Tuesday, 15 December 2015

Whole Wide World


Paul McAuley Whole Wide World (2002)
I'm vaguely aware of Paul McAuley having written some Doctor Who novella which was supposed to be good, and although I've read it, I can't even remember what it was called at the moment. More recently his short story Little Lost Robot so impressed me when it turned up in an issue of Interzone as to leave his name lodged in my head when I saw this in the buy it cheap before we pulp the lot sale from which I picked up Beyond the Beyond, Little Fuzzy and others; so what the fuck, I concluded. Why not?
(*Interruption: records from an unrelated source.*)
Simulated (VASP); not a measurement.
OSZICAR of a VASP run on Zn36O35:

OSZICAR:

There was some initial hesitation on my part because I recall enjoying Little Lost Robot almost in spite of how it was written, which seemed kind of shrill and screechy with a suggestion of someone trying far too hard. Whole Wide World is similarly shrill and screechy but I realise this is simply how McAuley writes and it actually works once you get used to it, particularly in the context of a hard-boiled cop thriller such as what this is. Part of the screechiness manifests here as pop culture references specific to my generation, and the title itself is of course taken from Wreckless Eric. I have reservations about this sort of deal, just as all those New Adventures with chapters named after songs by the fucking Cure or the Smiths used to irritate the living shit out of me, even if the books themselves were decent, as they sometimes were. It's probably not the fault of the author, but I think it annoys me in apart because it's the sort of thing I used to do before I learned how to write - chuck in a few references to your fave band so everyone knows how cool you are and hopefully nobody will notice that you can't write; plus I'm still horrified by the continued existence of terminally beige Doctor Who authors of a certain vintage whose work these days mainly comprises hanging around on bulletin boards having opinions and making joking references to having once been a contender. If you're not sure what I mean here, just find some Who themed forum and look for threads debating which was the greatest Style Council album.

Anyway, it's irritating but McAuley just about gets away with it because the rest is so engaging as for you not to notice. Although that said, the novel is not without its problems in other respects. Amongst these, the most pronounced is probably it being centred around the inevitably gruesome murder of a teenage girl who, for the purpose of the plot, may as well be a prostitute. The video of her murder is all over the internet so as to make a number of somewhat blunt points about voyeurism, freedom of information, and so on; but the choice of victim tends to align the work with a thousand other lazily-drawn dramas in which we don't have to worry too much about the pivotal bucket of bloody innards because it was only a prostitute and was therefore probably complicit in its own murder by some means. So at heart, Whole Wide World may as well be Lynda La Plante with aspirations.

Some of those aspirations were apparently sufficiently advanced in 2002 as to justify this being published as a science-fiction, but most of the technology fetishised herein has since become commonplace, leaving the novel as a weird kind of period piece in which everyone still smokes in the pub. It sort of strains towards William Gibson, but just doesn't quite have the language; and by the time our man jumps in his car and blasts out his tape of the Clash, I couldn't keep myself from thinking of Lester Girls and Apache Dick with their beloved Phil Collins album in Gerard Jones' The Trouble with Girls:



Whole Wide World isn't bad of it's type, and is quite possibly above average of its type, so I wasn't bored, just occasionally disappointed. This is mainly because it isn't really about anything. It just sort of points at a stack of porn and a CCTV camera whilst pulling a knowing face, and that's your lot. Need I say more?

Yes, because you didn't actually finish the sentence, Paul.

Paul McAuley can obviously write. I just think he could afford to be a bit more ambitious than he is here, and a bit less like he's aiming for the airport book stand.